So where do these landmarks lead us? The beginning of a journey that will be the most difficult we have ever taken as a species. We are just beginning to understand how wrong the old maps are for how we need to change. The catch is, if I’m correct, that all the old answers are gone. The easy way is to take the traditional, emotionally satisfying route of nationalism, racism, misogyny and reaction. There are always individuals who prey on the weak and insecure and promise them the return to lost glory or at least a comfortable living. These are almost always con games that take us back to where we were only older and poorer.
At this point I think we need to start looking at what it means to ensure happiness for the great majority of people. There are growing efforts to begin to define happiness more objectively and to judge societies on some independent scale. This is not just something you do when you have time. It’s not a luxury activity for the elite. Check back to the list above and think about how much of the anger and emotional mistakes are made because large segments of our population in any given place are unhappy. We have created a very distorted view of happiness as a product of the capitalist economics. That is clearly a system that has done all it can do and is now clearly a major part of the problem. Time to learn and move on.
A major issue, in fact the most difficult, will be dealing with administration of our societies. After some two hundred years of working on various types of representational government we seem to have failed. Small, homogeneous cultures can be moderately successful with well established parliamentary style governments as long as you don’t look too closely or stress them too much. Larger units, such as the US, Russia, the EU and others are, in fact oligarchies with growing gaps between the ruling elite and the rest of the population. The question seems to be, again, one of happiness based on the balance between security and opportunity. Ideologies of whatever type are, effectively, based on emotional manipulation. Given resources and a broad enough population this is a practical problem of production and distribution with an agreed range of minimum and maximum. The problem is that we have never had the ability to actually solve these problems without emotional appeals to some abstract justification to deny someone else’s happiness based on little more than guess work. What else is the appeal to racism, misogyny, bigotry but the justification to deny our shared wealth with the “others”? What we refer to as conservatism is exactly that, conserving what we have for ourselves. There is not enough. We’ll go broke supporting those damn immigrants.The economic reality is that immigrants are always quickly more productive than the people they have joined unless they are denied opportunity.

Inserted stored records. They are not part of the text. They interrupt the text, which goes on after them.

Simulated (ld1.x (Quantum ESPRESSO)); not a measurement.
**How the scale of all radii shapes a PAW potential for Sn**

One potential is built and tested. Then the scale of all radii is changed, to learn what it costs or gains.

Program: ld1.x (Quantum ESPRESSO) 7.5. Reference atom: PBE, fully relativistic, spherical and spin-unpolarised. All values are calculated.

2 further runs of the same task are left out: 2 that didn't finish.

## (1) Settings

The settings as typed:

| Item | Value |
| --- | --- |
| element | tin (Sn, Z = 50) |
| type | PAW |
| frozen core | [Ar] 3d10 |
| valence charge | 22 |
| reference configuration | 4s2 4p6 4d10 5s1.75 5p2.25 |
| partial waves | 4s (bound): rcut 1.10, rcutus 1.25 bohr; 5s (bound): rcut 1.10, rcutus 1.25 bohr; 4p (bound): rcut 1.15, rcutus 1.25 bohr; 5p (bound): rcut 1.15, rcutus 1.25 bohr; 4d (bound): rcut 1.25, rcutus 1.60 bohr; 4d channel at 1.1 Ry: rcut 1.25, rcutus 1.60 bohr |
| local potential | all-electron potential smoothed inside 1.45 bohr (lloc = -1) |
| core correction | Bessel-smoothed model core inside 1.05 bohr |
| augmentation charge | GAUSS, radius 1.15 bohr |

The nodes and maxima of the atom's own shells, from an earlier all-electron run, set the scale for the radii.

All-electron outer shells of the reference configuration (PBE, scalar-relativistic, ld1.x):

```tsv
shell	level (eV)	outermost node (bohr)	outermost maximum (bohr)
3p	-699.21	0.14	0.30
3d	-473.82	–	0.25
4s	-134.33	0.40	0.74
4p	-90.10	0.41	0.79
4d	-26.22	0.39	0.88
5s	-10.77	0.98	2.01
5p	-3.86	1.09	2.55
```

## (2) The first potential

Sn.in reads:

Notice how everything comes quickly to emotional arguments and not on standards or logical decisions on resource allocation. That’s all we ever had because we could not really solve those types of big data problems. But that is exactly what we are beginning to do. Isn’t it time to actually solve these problems of distribution? Not as political guesses but as complex but boring data collection and analysis problems? We couldn’t do this before. It is beyond our capabilities. But if we can solve the resource and distribution problems we can reduce politics to what that is really about: Do we have enough to be equitable for all and how much are we willing to share? We need to solve these problems as boring logistical problems and remove human emotion from our administration of ourselves.